Tor's extensions to the SOCKS protocol
Overview
The SOCKS protocol provides a generic interface for TCP proxies. Client software connects to a SOCKS server via TCP, and requests a TCP connection to another address and port. The SOCKS server establishes the connection, and reports success or failure to the client. After the connection has been established, the client application uses the TCP stream as usual.
Except as noted below, Tor supports SOCKS4 as defined here, SOCKS4A as defined here, and SOCKS5 as defined in RFC 1928 and RFC 1929.
The stickiest issue for Tor in supporting clients, in practice, is forcing DNS lookups to occur at the OR side: if clients do their own DNS lookup, the DNS server can learn which addresses the client wants to reach. SOCKS4 supports addressing by IPv4 address; SOCKS4A is a kludge on top of SOCKS4 to allow addressing by hostname; SOCKS5 supports IPv4, IPv6, and hostnames.
Extent of support
Tor supports the SOCKS4, SOCKS4A, and SOCKS5 standards, except as follows:
SOCKS4, SOCKS4A:
- The BIND command is not supported.
SOCKS5:
- The SOCKS5 "UDP ASSOCIATE" command is not supported.
- The SOCKS5 "BIND" command is not supported.
- SOCKS5 GSSAPI authentication, and its subnegotiation protocol, are not supported, even though they are listed as "MUST support" by RFC 1928.

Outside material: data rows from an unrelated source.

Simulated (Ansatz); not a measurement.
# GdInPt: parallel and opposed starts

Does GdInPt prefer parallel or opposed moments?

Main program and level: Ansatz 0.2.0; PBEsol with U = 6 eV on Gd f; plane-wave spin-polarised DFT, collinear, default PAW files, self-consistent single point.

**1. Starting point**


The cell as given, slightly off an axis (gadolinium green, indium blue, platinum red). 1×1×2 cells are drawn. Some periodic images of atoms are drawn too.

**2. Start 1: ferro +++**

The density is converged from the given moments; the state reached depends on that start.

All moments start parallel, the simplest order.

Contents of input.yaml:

- As an extension to support some broken clients, the C tor implementation allows clients to pass "USERNAME/PASSWORD" authentication message to us even if "NO AUTHENTICATION REQUIRED" was selected in the "METHOD selection message". (In such cases, the provided "USERNAME/PASSWORD" authentication message is interpreted as if "USERNAME/PASSWORD" authentication had been selected in the "METHOD selection message.") This technically violates RFC 1929, but ensures interoperability with somewhat broken SOCKS5 client implementations.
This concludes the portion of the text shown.